The author is an assistant professor at The Ohio State University.
Climate change refers to long-term shifts in temperatures and weather patterns, and it is a consequence of global warming, which is caused by greenhouse gas (GHG) emissions. Greenhouse gases are produced and emitted as a result of human activities.
When the production and emission of GHG expands, they accumulate in the atmosphere. With a thicker layer of GHG in the atmosphere, higher amounts of solar radiation are maintained closer to earth, increasing heat retention. This is global warming.
Global warming does not mean that all places on earth will get warmer. Global warming causes climate to change and initiates a greater number of extreme climatological, hydrological, and meteorological events. Climate change is, therefore, a higher probability or a higher frequency of extreme temperatures (cold or hot), drought or flooding, fire, storms, tsunami, and earthquakes. It all starts with GHG emissions.
The greenhouse gases
There are 86 GHGs known so far. The three most important ones are carbon dioxide (CO2), methane (CH4), and nitrous oxide (N2O). In agriculture, the majority of CO2 (94%) comes from land use change, such as deforestation, fire, or burning; the rest (6%) comes from soils, such as microbial respiration, or organic matter decomposition.

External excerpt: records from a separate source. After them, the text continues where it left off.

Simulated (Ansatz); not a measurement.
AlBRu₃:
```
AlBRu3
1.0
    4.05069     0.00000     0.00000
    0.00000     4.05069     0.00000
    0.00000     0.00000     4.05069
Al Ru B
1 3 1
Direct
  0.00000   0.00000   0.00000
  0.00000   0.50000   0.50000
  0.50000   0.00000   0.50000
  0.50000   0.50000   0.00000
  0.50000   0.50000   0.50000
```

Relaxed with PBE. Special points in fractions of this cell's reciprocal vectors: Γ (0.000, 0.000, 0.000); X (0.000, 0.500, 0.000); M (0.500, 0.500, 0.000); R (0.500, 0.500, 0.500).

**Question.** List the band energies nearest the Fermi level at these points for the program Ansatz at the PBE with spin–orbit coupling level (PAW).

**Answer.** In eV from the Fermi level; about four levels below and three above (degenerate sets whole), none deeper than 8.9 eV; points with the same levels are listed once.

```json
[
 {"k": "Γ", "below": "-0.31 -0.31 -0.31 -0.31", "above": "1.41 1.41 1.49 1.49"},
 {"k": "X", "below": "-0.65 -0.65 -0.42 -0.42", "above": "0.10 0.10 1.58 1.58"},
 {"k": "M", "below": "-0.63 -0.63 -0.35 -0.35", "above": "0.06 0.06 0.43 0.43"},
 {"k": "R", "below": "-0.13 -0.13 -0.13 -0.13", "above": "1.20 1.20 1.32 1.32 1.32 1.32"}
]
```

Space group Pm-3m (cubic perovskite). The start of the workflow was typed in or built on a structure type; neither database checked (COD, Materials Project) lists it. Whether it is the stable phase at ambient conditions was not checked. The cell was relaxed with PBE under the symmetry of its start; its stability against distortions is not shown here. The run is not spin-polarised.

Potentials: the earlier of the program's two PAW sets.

The CO2 that is emitted from soils is not of concern because it is considered part of a “closed cycle” with the uptake of CO2 from plant photosynthesis. The same is true for CO2 from animal respiration.
Most methane (93%) is coming from enteric fermentation, which is a natural process in ruminant digestion; animal waste deposition, decomposition, and pastures; manure storage; and manure application. Nitrous oxide comes primarily from soils (95%), including animal urine deposition in pasture soils (40%), inorganic fertilization, and plant residue decomposition.
It begins with nutrient loss
Generally, nutrient cycling is highly efficient in natural or undisturbed ecosystems, such as forests and native grasslands. In these ecosystems, the synchronization between available nutrient supply and demand by plants is high. The content of nutrients unused (and susceptible to loss) in soil solution is low because nutrient cycling between soil and plants is efficient. Compared to a natural ecosystem, a managed or agricultural ecosystem (or agroecosystem) is more complex, with a larger number of nutrient fluxes in and out of the ecosystem, lesser ability to stock nutrients and, consequently, less nutrient cycling.
The ecosystem components — plant, soil, water, and atmosphere — are intimately connected, and changes in a specific part result in changes in one or more other areas. For example, in grazed pastures, the grazing management implemented establishes rates of plant growth, senescence, and decomposition. These processes, in turn, affect animal related variables, such as grazing losses, excreta distribution, and the amount of nutrients excreted by animals.
Animal variables affect soil characteristics, such as moisture, temperature, pH, aeration, and density. Soil microbial community development and activity establish the intensity of processes associated with production
of CO2, CH4, and N2O in the soil of grasslands. In addition, grazing changes the swards’ structure, affecting herbage quality and, consequently, enteric CH4 emissions.
Another example is the rise in forage primary productivity through the addition of nitrogen fertilization that might increase carbon (C) storage belowground, but simultaneously increase N2O and CH4 emissions from soils.
It ends with management
In any ecosystem, excess nutrients not used by plants or by the microbial community are lost. Nutrients losses in agroecosystems might occur by runoff, erosion, leaching, volatilization, or finally, GHG emissions. Although carbon is technically not considered a nutrient, it is an important element for ecosystems resistance and resilience.
Greenhouse gas emissions, such as CO2, CH4, or N2O, can be seen as nutrient (or element) losses. If we consider that GHG emissions are not different than any nutrient loss, we can apply nutrient management practices to reduce their losses and, therefore, mitigate climate change.
Nutrient management considers the right amount, right source, right placement, and right timing of fertilizers, manure, amendments, and organic by-products to soils as sources of plant nutrients. By considering the “Four R’s,” nutrients taken up by crops are maximized and nutrient losses are minimized. If nutrient loss is minimized, so are the environmental impacts, such as leaching, eutrophication, and water contamination. Conservation management strategies that were designed to reduce nutrient losses to waterways, for instance, work just as well to fight climate change. For example:
- Strip tillage — reduces C loss and increases C sequestration over time.
- Low disturbance manure injection — reduces C loss, increases C sequestration over time, and reduces CH4 and N2O emissions from manure on soil surface.
- Adding grass to alfalfa or grass forage mixes — increases nutrient use and timing, reducing losses via N2O. Also cuts back entric CH4 emissions and soil C loss, increasing sequestration.
- Reduced fertilizer input — reduces losses via N2O.
If climate change is simply viewed as another type of environmental impact, strategies or practices that are considered conservationist and sustainable will work just as well to reduce GHG emissions and mitigate climate change.